No sooner had Boeing announced intent to move finishing work on its 737s to an idle plant in Long Beach, California, than representatives of the International Association of Machinists and Aerospace Workers (IAM) started wailing about losing jobs overseas.

Certainly, there have been serious job losses because of NAFTA and the cost-cutting, “downsizing” practices of U.S. corporations, but when a union cries wolf over a small step the company would take to rehire unionized employees, then you know that there are some very dim bulbs in charge of the IAM. The Boeing move will not put employees in the Puget Sound out of work and it will employ laid-off workers in Long Beach at old McDonnell Douglas plants. Furthermore, those workers are union employees, too, albeit members of the United Auto Workers.

If anything, this move, and the IAM’s overheated response, point to a failure of many trade unions to recognize that their first and foremost duty is to organize and build bridges with fellow workers, not to enhance their own, independent union. The IAM should have been working to unite with McDonnell Douglas workers as soon as the merger was announced, and fight for benefits and job protection for them as well; instead, the IAM has been happy to more or less ignore the McDonnell Douglas workers as long as no IAM members lose their jobs here. This is a clear example of how trade unions often act like major corporations to carve out and defend their own turf, regardless of how it may hurt the community as a whole.

Another example of this is the local IAM’s endorsement of reactionary Republican Rep. Jack Metcalf for Congress. A fatuous statement by Bill Johnson, the district president of the IAM, says it all: “We have always told our members we are a non-partisan organization, and this proves it.”

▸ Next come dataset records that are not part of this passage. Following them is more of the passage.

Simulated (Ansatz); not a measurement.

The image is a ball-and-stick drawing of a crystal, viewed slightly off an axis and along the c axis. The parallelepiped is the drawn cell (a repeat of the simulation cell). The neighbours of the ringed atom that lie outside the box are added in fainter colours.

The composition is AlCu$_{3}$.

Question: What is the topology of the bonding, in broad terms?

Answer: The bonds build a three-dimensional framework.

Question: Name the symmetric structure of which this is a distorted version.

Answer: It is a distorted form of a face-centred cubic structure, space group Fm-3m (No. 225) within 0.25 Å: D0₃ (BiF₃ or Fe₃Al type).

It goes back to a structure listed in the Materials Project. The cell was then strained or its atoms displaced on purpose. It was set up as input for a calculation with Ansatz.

What it really proves is that trade unions like the IAM will support politicians on the very narrow issue of job protection, while ignoring the broader impact on the community of supporting such right-wing fanatics. The IAM endorsed Metcalf because he’s a critic of free trade (as many conservatives are) and he has “made a difference on a couple of votes” in the House. On the other hand, Metcalf has also earned high marks from the Christian Coalition, the U.S. Chamber of Commerce, and the National Federation of Independent Business. As a state senator, he had numerous, documented links with white supremacist groups. Obviously, it doesn’t bother the IAM to be in such company.

Trade union membership is declining for a reason. Unions must pull back from the politics of endorsing candidates who (in their eyes) are less horrible than the alternative, and must begin using their members’ dues to fund projects that will have more impact (and do much less damage) for their members and the community as a whole. If, for example, the IAM had fought as hard to save the jobs of 5,000 UAW workers in Long Beach and insisted that they be paid at the same rates as IAM workers and with the same benefits package, there wouldn’t be the current fear that Boeing would rehire these workers at lower wages to undercut the IAM. Furthermore, if the IAM had not allowed itself to be lulled by Boeing’s talk of moving those 5,000 jobs north to Seattle, there might not be such a heavy backlog still plaguing the commercial aircraft division. When Boeing Chairman Phil Condit announced the layoffs in Long Beach in April, the IAM could have resisted by pointing out that the company had more than enough work to spread around. Now, however, Boeing continues to pay out millions of dollars in late shipment fees to customers. That’s millions that it can’t pay to its workers; when the millions do come, they’ll get diverted to shareholders first. And Boeing will fight all the harder against pay increases when the next contract is up for renewal.

In short, someone at the IAM needs to get a clue. The message is simple: if you act like the boss, expect workers and the community to treat you the same way as they treat the boss–with contempt and distrust.